What Does the Close Senate Race Mean for the Future of Virginia Politics?

Eighteen years ago, Mark Warner found himself in a similar situation as his challenger Ed Gillespie is in now, recalls The Richmond Times-Dispatch.

In 1996 Mark Warner lost a race challenging Republican Sen. John W. Warner by 5 percentage points, but this close race allowed Mark Warner and his supporters to remain confident that he had a future in Virginia politics.

Analysts are hinting that the close race between Warner and Gillespie may result in Gillespie having a similar future after losing by fewer than 17,00 votes.

Gillespie’s success energized the state’s Republican party who had lost four straight senate races, two straight presidential elections and suffered a Democratic sweep in 2013 for governor, lieutenant governor and attorney general.

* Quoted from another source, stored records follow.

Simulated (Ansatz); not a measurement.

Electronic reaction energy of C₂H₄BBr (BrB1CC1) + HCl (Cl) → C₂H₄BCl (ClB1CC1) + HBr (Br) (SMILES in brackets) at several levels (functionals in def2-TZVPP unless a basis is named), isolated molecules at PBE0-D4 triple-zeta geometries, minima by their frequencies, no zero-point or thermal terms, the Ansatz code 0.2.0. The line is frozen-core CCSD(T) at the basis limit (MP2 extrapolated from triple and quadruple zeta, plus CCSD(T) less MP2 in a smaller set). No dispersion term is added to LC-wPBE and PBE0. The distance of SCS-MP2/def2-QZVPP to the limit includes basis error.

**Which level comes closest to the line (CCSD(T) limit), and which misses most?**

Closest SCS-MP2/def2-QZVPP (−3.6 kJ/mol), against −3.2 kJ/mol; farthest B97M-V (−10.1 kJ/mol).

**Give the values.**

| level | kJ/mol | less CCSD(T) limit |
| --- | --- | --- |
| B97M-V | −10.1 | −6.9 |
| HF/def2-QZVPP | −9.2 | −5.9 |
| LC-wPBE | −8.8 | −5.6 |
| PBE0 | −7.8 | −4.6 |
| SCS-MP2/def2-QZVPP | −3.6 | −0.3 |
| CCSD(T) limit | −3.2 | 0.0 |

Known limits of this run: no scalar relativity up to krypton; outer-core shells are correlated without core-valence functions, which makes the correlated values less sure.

Gillespie’s  little financial support from outside of Virginia, lack of experience in running for elected office and no name recognition made it even more surprising that he almost defeated Warner, who had previously enjoyed the luxury of being polled as Virginia’s most popular politician.

Ed Gillespie’s success in his campaign against Warner leaves him poised to have a second act. He now will have his “first pick” if he decided to pursue the Republican nomination for governor in 2017 or to take on a race against U.S. Sen. Timothy Kaine (D) in 2018.